I would love to flirt over some fruits or vegetables in the supermarket and have a meet cute, but some of those days are long gone. Some. If you are fortunate enough to have a situation like that present itself, then roll with it. Otherwise, it’s time for some action.
What action will you take now that you have figured out that you have to move past wanting to get started?
If you're not about going online, and you don't want to succumb to the inevitability of online dating, then it's in real life. At some point, after venturing out and being in different settings, then you're going to have to engage. There's many levels of it. You don't have to come out hot and heavy either.
Guess what? Other folks out there are scared, nervous, cautious, and don't want to make a first move either. But, if you want someone one day, then you have to talk to people, exchange looks, learn about them, and “see” them.
I enjoy talking to people in general. If I am curious about someone then I will converse with them. Someone may catch my eye by how they carry themselves, hearing them interact with others, or by their aesthetic or style.
I may become intrigued by a person, and it does not have to be about dating. It could be a guy or girl who just has something that piqued my interest. I can find the smallest or most obvious thing to chat with them about. Being observant is helpful but being genuine is key.
For me, the other component to this is that there is no agenda other than answering the question in my mind: what are they drinking; what did they order; what are they reading; who are they?? I respect whatever reaction they have to me speaking to them or when I make an inquiry. Often, I just say exactly what I am thinking:
“You have such style and I just wanted to tell you that it’s very___”
—>[cool, chic, notable, on point].
“Excuse me, I don’t want to intrude on your time, but can I ask you about your___”
—>[drink, book, cologne/perfume, haircut, food].
“You caught my eye and I wanted to say hello.”
Those are a few examples and again, that’s for guys or girls.
At times, their demeanor softens fairly quickly. We could have a 2-minute, 5-minute, or 20-minute conversation. The main thing is that I am engaged with them, making eye contact, and I am actively listening. That constitutes the being “seen” thing. I go off of what the other person is giving or not giving. If the conversation is fading, then I thank them for their time and wish them well.
If the person is stand-offish from the start, then I keep the interaction quick. I then thank them for letting me borrow some time from them and I wish them well. That can end with a shared smile and sometimes with a handshake. If I bump into that person again, they usually smile, nod, or wave the next time I see them. If they were very chilly in any part of our interaction - then that is that. I do not push or proceed any further.
I am genuine in my inquiries, and I think me enjoying meeting them or chatting with them is quite apparent. There are usually takeaways from these interactions, and I achieve what I intended - to learn something and make an introduction.
It is important to note that I am not always enthralled with a person, but it is usually a positive experience. You might find yourself moving away from some folks quickly, after learning more, or because you're not into what you saw or learned. These encounters are good practice, and it gets your confidence up. You need reps and practice. You just do. That’s how you improve and become more comfortable.

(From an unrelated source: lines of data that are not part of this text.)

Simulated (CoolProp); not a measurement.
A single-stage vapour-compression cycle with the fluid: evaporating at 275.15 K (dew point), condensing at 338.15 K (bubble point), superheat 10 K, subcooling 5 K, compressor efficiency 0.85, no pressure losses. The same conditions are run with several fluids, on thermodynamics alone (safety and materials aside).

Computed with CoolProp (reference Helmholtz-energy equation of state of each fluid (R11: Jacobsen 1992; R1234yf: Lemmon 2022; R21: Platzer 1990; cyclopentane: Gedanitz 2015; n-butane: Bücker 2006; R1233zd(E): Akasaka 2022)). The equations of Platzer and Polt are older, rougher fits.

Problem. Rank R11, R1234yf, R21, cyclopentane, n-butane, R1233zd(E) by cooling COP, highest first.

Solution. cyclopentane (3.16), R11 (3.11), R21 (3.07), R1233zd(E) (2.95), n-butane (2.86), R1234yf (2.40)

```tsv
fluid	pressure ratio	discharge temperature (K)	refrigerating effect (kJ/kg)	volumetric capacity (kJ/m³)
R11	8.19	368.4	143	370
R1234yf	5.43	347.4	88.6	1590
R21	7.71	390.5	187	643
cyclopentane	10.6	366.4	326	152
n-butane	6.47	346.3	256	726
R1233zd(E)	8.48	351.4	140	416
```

Think about where you can get these reps in. It’s okay to scout who is out and about at usual places where you hang out. That is a fine place to start. It will be helpful to explore different settings where you can interact with people. Going to places connected to interests that you have will give you an easy set-up of things to discuss.
Venturing out to places that are related to something that you are not familiar with, but are interested in exploring, will give you a chance to chat with someone and learn something. Having conversations where someone is teaching you something or informing you about a topic or place is another launchpad for initiating and sustaining discourse.
If it is very tough for you, then I would start with the familiar place and engage with someone you don’t know. It does not have to be for the purpose of dating or sparking romance. Just have a chat, learn something about someone, and see how it goes. While you are getting reps in for yourself and engaging with a person – be committed to learning a detail about them and be genuine with your interest.
If you are not exactly shy but you may be intimidated or unsure about initiating contact with someone new – you will have to overcome that initial wave of protecting yourself from potential rejection or a perceived lack of acceptance. You can do it. Letting go of your ego, which does not mean it is a big one, is key.
One’s self-esteem is under attack throughout the dating process. The ups and downs of making connections with others can pick at your sense of self. You may ask, “Why don’t they want me” or “What is it about me that is not resonating” with a person. Those are not the questions to ask yourself. It does not help your confidence and that direction of thought can make some feel debilitated, depressed, and discouraged.
Each instance, encounter, and experience with one person does not add up to this ultimate designation of who you are, what you have to offer, and your worth.
Let’s keep it simple and start out with a “Hello.” Let’s explore something different and learn something new about someone else. The main thing, which is important, is to let someone be “seen” and…let them see you.